Despite a resolution from the Makabayan bloc urging the House committee on human rights to investigate the police for its “warrantless” arrests, nothing much has been heard of them since, no cases filed, no sanctions imposed. And whatever happened to the lumad students in both rescue missions? Are they even back in school? What is the government doing to address their concerns?
Wanton Red-tagging
In a joint statement, Ocampo and Castro denounced the decision as “unacceptable and unjust,” adding that the “wrongful conviction speaks of the continuing persecution of those who are helping and advocating for the rights of lumad children.”
According to the nongovernment Save Our Schools (SOS) Network, at least 176 of their schools in Mindanao have been shut down by the Duterte administration, depriving at least 5,500 indigenous children of education. The group—which helped organize the solidarity mission—said the ruling is “part of a broader, systemic effort to criminalize … and silence advocates for indigenous rights.”

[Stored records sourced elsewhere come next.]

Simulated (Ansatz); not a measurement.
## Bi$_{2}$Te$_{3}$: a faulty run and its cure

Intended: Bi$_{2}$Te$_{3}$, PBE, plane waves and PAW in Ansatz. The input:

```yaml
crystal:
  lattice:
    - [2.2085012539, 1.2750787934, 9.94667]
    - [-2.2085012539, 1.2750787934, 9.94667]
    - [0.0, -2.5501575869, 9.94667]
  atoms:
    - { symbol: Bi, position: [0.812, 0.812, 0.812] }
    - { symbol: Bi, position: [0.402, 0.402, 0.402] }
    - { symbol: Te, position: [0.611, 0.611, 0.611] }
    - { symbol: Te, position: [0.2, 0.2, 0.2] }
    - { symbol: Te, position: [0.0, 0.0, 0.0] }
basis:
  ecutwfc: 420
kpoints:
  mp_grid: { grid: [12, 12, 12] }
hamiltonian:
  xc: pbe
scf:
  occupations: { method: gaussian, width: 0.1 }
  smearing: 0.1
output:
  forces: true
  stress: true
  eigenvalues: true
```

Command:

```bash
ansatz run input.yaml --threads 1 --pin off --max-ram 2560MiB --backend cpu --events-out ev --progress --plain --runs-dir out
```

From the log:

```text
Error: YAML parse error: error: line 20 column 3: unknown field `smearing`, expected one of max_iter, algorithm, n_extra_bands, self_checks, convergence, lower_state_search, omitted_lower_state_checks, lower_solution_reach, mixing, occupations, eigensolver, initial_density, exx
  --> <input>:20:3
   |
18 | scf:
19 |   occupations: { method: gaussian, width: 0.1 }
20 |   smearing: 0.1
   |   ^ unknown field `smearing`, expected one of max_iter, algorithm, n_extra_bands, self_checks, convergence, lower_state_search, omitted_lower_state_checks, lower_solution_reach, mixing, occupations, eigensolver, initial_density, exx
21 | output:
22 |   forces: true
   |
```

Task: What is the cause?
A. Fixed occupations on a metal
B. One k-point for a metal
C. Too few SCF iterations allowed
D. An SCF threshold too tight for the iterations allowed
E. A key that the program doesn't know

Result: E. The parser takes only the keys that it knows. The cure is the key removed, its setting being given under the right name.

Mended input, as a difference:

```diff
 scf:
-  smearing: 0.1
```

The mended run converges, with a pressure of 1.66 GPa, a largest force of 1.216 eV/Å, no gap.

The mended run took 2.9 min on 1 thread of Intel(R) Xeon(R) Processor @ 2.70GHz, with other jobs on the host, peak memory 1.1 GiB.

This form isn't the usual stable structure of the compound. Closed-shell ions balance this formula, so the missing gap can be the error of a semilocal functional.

It also noted how former president Rodrigo Duterte has yet to face accountability, despite his clear violation of Republic Act No. 8371 or The Indigenous Peoples Rights Act of 1997. No less culpable is the widely discredited National Task Force to End Local Communist Armed Conflict, whose wanton Red-tagging had led to the closure of lumad schools. In a major ruling on May 8, 2024, the Supreme Court declared Red-tagging as a threat to people’s life, liberty, and security. Is the justice department even aware of this, and what is it doing against habitual offenders?
Political payback
The child abuse conviction is the latest instance of the law and court processes being weaponized for political payback. Recall the trumped-up drug charges against former human rights commissioner and senator Leila de Lima, which were dismissed after her almost seven years’ detention when prosecution witnesses—convicted drug felons—recanted their testimony, coerced they said by no less than Duterte’s top justice officials. Then there’s the Supreme Court ruling against Duterte’s move to invalidate the presidential amnesty granted former senator Antonio Trillanes allegedly because his application papers had been misplaced. Recall as well how former chief justice Maria Lourdes Sereno was ousted based on a quo warranto petition by her peers, instead of the constitutionally mandated impeachment process. All three are outspoken critics of the Duterte government’s brutal drug war.
With next year’s elections looming, and politicians using all means, including controversial court rulings, to pin down potential opponents, it is imperative for the Marcos administration to look into suspicious cases and crack the whip on those who would subvert the justice system to serve their political masters. The world—and the International Criminal Court—are watching.